FURTUM theft, is the act of unlawfully handling a thing capable of being stolen, wit]h the wrongful intention either of entirely appropriating it, or only of making use of it, or of obtaining possession of it, for the sake of gain. Thus it is defined by Paulus (Dig. 47, 2, 1, 3: cf. Inst. 4.1, 1) as being “contrectatio rei fraudulosa lucri faciendi gratia vel ipsius rei vel etiam usus ejus possessionisve.” Movable things only could be objects of furtum, for the opinion of some jurists that there could be furtum of land did not prevail (Dig. 41, 3, 38: cf. Gell. Noct. Att. 11.18). Things without an owner (res nullius) as were animals ferae naturae in a free state, and things abandoned by their owner, could not be stolen; but everything subject to the will of a paterfamilias, which was not res immobilis, was capable of furtum, [p. 1.895]including free persons under power as well as slaves.
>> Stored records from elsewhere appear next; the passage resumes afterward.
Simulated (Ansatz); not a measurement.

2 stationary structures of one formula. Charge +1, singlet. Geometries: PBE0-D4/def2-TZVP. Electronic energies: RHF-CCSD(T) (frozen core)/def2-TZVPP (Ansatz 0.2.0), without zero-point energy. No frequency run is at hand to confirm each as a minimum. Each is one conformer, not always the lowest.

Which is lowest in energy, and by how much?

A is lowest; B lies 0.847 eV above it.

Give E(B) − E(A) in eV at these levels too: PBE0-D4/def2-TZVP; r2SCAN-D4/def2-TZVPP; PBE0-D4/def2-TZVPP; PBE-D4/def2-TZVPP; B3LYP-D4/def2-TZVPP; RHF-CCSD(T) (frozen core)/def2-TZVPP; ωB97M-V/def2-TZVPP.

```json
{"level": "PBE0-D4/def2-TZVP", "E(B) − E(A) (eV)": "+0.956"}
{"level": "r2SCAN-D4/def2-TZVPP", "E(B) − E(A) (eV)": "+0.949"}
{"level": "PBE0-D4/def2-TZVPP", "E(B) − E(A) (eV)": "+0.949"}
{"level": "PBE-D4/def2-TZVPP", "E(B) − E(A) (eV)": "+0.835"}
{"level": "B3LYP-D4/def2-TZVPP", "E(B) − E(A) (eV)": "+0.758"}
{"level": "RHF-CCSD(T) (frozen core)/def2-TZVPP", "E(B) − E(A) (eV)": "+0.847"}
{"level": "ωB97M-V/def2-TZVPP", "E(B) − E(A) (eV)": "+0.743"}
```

There could be no furtum unless there was an animus furandi, or wrongful intention of appropriating property ( “furtum ex affectu consistit,” Gaius, 2.50): consequently a person who took the property of another in the belief that it was his own did not commit it. It was not, however, necessary that a person taking a thing should know whose property it was: the bare knowledge of a finder of lost property that it belonged to some one was sufficient to make him liable if he appropriated it. The intention had to be directed to gain; hence, an act of interference with the property of another, done merely in a sportive way or maliciously, was not furtum.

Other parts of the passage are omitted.